Ministers mull South Island Marine Protected Areas
A final report by the South East Marine Protection Forum released on Wednesday, sets out two options to protect marine areas off the east coast of the South Island, for consideration by Fisheries Minister Stuart Nash and Conservation Minister Eugenie Sage. The recommendations were called for to ensure that New Zealand honours its international commitments to conserving at least 10% of its coastal and marine area by 2020.
The south-east coast was singled out for consideration, given that it is the only large coastal region in the country without any marine protected areas. Its spectacular coastline is home to some of New Zealand’s most endangered species such as the yellow-eyed penguin, northern royal albatross and New Zealand sea lion. It boasts rare, deep water bryozoan thickets that provide protection from predators for juvenile species, as well as giant kelp forests that provide habitat for many fish species.
The two options for networks of marine protected areas (MPAs) lie off the coast from Timaru in South Canterbury, to Waipapa Point in Southland. The Forum consulted in late 2016 with the public, industry and stakeholders on 20 sites for possible inclusion in a network of marine protected areas. More than 2,800 submissions were received during public consultation.
Network 1 covers 1267 km2 of the Forum region and includes 18 of the 22 coastal habitats in the Forum region, seven of 12 estuarine habitats and two biogenic habitats.
Network 2 covers 366 km2 of the Forum region, includes 10 of the 22 coastal habitats, no estuarine habitats and two biogenic habitats.
The Forum’s report provides detailed recommendations and explains the broader cultural and customary contexts of the marine habitats, as well as the economic, social and environmental considerations it took into account. The Ministers will now work through the next steps, which involves consultation with colleagues and agencies.

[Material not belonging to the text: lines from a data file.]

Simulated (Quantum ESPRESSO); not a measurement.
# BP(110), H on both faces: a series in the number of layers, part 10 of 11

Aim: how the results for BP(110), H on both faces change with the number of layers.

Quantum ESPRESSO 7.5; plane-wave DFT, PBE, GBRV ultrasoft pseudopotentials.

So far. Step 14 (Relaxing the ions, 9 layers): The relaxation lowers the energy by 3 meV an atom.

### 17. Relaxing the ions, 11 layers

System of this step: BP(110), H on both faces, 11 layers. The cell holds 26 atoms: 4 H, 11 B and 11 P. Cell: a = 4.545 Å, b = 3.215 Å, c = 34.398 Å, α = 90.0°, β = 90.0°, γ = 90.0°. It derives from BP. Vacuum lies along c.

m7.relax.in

The South East Marine Protection Forum, chaired by Maree Baker-Galloway, Partner, Anderson Lloyd, is an independent body established by the previous government in 2014. It includes representatives of Kāi Tahu as manawhenua, commercial and recreational fishers, tourism, science, the environmental sector, and the broader community. The 2 final options were arrived at after exhaustive consideration of 20 possible locations. Noting the enormous commitment each forum member on behalf of iwi, stakeholders and other community interests, Ms Galloway said: “This process has been part of Forum members’ lives for three and a half years. Each member, past and present, deserves recognition and huge thanks for their efforts.”
The Ministers said it was not yet clear what steps would be needed if new marine protections are required for the South Island’s south east coast. Before any changes are made to existing protections, they will seek the views of all parties in Parliament and invite public submissions.
Mr Nash noted that both he and Ms Sage are satisfied with the quality of the report and the robust process followed by the Forum. “In the end the report reflects the diverse range of views. We will now carefully consider the Forum’s recommendations,” he said.